We would like to share more details about the events that occurred with Phrase between 04:50 PM CEST on November 13, 2023 and 04:00 PM CEST on November 14, 2023 which led to a partial outage of some of the services under the Phrase Strings application and what Phrase engineers are doing to prevent these issues from happening again.
On November 13, addition of new middleware in the Strings application job processing framework led to an unexpected outage of background job processing which led to delay in the completion of some actions:
During the outage, notifications and webhooks delivery were also impacted.
12:14 PM CEST: The problem is identified after reports of parts of the application behaving unexpectedly.
13:41 PM CEST: The pull request that introduced this change is reverted and most of the affected parts of the application return to their normal behavior.
17:00 PM CEST: Most of the critical background jobs that were missed during the outage are manually triggered.

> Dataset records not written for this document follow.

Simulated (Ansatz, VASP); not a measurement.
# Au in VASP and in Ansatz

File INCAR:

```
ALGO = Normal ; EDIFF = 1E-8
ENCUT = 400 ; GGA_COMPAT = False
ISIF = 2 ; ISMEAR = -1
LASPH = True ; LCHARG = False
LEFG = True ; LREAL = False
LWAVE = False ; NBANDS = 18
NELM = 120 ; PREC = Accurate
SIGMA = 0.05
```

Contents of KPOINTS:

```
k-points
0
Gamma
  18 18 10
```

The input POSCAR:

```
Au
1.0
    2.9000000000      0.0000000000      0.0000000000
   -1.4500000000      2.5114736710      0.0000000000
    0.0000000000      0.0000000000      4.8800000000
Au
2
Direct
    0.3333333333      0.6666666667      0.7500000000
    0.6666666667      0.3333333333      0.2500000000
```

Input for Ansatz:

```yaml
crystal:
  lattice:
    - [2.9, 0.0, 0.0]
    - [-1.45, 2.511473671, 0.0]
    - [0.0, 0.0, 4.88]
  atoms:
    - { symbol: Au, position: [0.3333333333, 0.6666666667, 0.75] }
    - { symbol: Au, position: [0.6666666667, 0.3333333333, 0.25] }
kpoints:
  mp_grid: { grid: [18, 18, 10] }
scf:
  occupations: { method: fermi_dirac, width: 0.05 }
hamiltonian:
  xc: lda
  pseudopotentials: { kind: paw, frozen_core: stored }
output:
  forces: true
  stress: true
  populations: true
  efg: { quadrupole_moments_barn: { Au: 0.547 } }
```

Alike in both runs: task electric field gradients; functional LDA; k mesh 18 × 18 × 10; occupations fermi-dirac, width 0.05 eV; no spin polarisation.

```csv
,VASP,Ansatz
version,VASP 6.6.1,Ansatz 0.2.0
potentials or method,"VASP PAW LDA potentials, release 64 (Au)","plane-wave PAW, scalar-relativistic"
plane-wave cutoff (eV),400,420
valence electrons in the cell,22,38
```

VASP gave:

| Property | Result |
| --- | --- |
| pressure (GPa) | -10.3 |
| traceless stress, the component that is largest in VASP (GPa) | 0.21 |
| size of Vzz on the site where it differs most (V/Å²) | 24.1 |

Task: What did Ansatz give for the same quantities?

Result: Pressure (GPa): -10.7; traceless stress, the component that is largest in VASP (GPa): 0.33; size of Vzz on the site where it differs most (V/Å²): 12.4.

The root cause of the issue was narrowed down to new middleware that was introduced into the background job processing framework that was meant to provide better internal visibility around the job execution process. Although there are checks in place to ensure that every change made to the application’s codebase fulfills a predefined set of requirements before it can be rolled out, in this case, the issue was only visible once it got into the production environment.
To prevent any further disruptions of this kind, additional checks and monitoring have been put in place.
Firstly, we want to apologize. We know how critical our services are to your business. Phrase as a whole will do everything to learn from this incident and use it to drive improvements across our services. As with any significant operational issue, Phrase engineers will be working tirelessly over the next coming days and weeks on improving their understanding of the incident and determining how to make changes that improve our services and processes.